BASEBALL is a great way to measure time if you have all summer. So is gardening. Recently, as I lugged my lawn mower up the stairs from the basement for a final run, I bumped my head on something bouncy. I looked up. A hugh sunflower swung there, heavy with seed, nodding, curving its tough, hairy stem toward earth. A whole summer is packed into those seeds, food for blue jays and gerbils. Beyond the sunflowers, the little garden my wife and son planned in the spring is now a riot of color. In a circle about 10 feet in diameter, memories of the California coast and Central Valley vie with New England natives for water and light. A hardy yucca plant crowds a Peace rose. Fire-tipped spikes of celosia shoot above golden poppies. Over lowly gerbera daisies floats a Tropicana rose. Strings of sweet peas - all pink, lavender, and pale green - cling and climb a 10-foot oak post capped by a wrought-iron whale, a New Englandy version of a Renaissance fountain.

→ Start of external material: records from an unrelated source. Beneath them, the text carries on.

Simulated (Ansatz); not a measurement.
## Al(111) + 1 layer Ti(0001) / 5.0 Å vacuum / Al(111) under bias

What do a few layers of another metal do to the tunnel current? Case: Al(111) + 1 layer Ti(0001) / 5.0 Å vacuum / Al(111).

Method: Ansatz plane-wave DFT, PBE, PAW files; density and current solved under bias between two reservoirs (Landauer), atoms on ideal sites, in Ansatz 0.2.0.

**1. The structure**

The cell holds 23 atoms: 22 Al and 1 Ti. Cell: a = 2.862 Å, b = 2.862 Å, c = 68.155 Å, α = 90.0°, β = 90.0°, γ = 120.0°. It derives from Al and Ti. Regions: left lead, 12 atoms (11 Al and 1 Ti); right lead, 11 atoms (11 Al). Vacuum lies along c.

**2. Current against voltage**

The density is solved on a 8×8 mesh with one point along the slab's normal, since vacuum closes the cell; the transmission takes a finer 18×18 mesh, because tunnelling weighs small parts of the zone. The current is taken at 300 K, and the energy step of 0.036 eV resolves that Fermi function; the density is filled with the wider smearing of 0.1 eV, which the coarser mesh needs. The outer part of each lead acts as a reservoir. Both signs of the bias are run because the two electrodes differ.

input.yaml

``Blessed be agriculture! - if one does not have too much of it,'' wrote Charles Dudley Warner in ``My Summer in a Garden'' (1870), one of the pieces by American gardening writers collected in Allen Lacy's The American Gardener, a sampler (Farrar, Straus & Giroux, New York, 367 pp., $18.95). Warner reminds us that the little farm, the villa rustica, praised by leisure-loving Horace, was within earshot of the emperor's villa, where power was celebrated in gardens of Oriental splendor, in the midst of which was a tiny island, reached by two retractable drawbridges, every man's getaway.
As Louise Beebe Wilder noted in 1932, ``Nor is the fragrant garden ever wholly our own.'' Our little effort blessed the lady across the street. We put her in charge of the roses while we were away this summer; when we came back, her house was fragrant. As I work, my mind's eye sometimes opens on the image of my father's bent back bronze in the valley sun. Still, however self-absorbed the gardener becomes, his garden blesses many, as my father's did.